I Am All the Loves I Have Ever Known closes 2024 and opens 2025 with a contemplative gesture towards self-actualization and self-recognition in and through relationship with others and place. The exhibition centers ecology as a way of thinking, perceiving, relating, and understanding – tracing encounters and symbiotic relationships found in the natural environment within personal, interpersonal, and collective experiences. The curatorial concept was triggered by a title of one of Louise Mandumbwa’s works, "All the Loves I Have Known" (inspired in turn by a Toni Morrison quote, "I am all the things I have ever loved").
An ecological mindset considers intersections of structure and improvisation within continuous cycles and iterations of destruction, decomposition, repair, and renewal – the ways in which labor, love, and leisure are intertwined in our conceptions of caretaking, caregiving, work, and play. The literal and figurative borrowing from ecology encourages a close consideration of the smallest of elements in the grand scheme of things, the notes strung together in a melody, the banter between friends, the mulching of soil before planting, the underlayer or sketch marks beneath a painting, or the wire skeleton holding up a layered fibre body.

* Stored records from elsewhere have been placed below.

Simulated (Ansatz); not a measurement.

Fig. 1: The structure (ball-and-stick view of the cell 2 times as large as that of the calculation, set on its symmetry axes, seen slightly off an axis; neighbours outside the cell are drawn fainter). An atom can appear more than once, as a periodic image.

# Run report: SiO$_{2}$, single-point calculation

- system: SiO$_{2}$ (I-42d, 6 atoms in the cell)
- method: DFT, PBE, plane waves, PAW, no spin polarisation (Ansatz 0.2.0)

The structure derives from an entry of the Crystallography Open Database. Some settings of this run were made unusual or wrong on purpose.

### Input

Louise Mandumbwa’s works in the exhibition are portraits of beloved friends and family members painted in oil but with the tenderness of a pencil or charcoal drawing, shown alongside a panel piece incorporating fragments of plant life, a nod to the gardens Mandumbwa recalls as home and featured in her poem "I am all the loves I have ever known." In the poem Mandumbwa speaks of her mother’s gardens – "That I remember the gardens she kept at each house we called home better than the rooms inside of them." The plants in the gardens and the gardens themselves not only form a part of home, but hold a space for a sensorial recollection, a memory of home that is both embodied and ephemeral.
The paintings by Nicolas Coleman center around music and summertime. The compositions all include figures in an interior space with a window looking out to a different landscape: mountains, gardens, and the blues of water and skies. These spaces and settings are all imagined but draw inspiration from Coleman’s recent travels across the United States and to the South of France. Mirroring the theme of music, the artist created compositions that are lyrical, bright, and expressive while simultaneously including elements of melancholy in the expressions of the figures. With the juxtaposition of interior and exterior, bright jovial colors, and the figures’ somber expressions, the music and dancing captured in the still images harken to the fragmented and yet inter-connected ways that we reconstruct our memories of the people, places, and things we have encountered.
In ecological considerations, human interactions and relationships occur in concert with (for better or worse) the broader natural environment, in body, in mind - embodied. There is a gentle invitation to understand human beings as being part of (not apart from) nature, embodied in it, and that nature is itself an unyielding force that has the capacity to engulf, consume, and regenerate itself. Nnenna Okore’s wall-engulfing installation When All Is Said and Done is made from burlap, dye, wire, and yarn and the work explores and utilizes the inherent physicality, durability, and apparent fragility and flexibility of burlap and wire. The textured sculpture sprouts from the walls like an organism growing outward to meet the space, inviting the viewer to contemplate the passing of time, through growth, death, decay, and re-growth – perhaps mimicking life forms drawn from the viewer’s own memories and imagination. The two-part sprawling piece comprises of billowing waves of stretched natural fibre layeres shaped on a black wire frame, with root-like forms of swooping and entangled threads in hues of red, dark purple, and brown.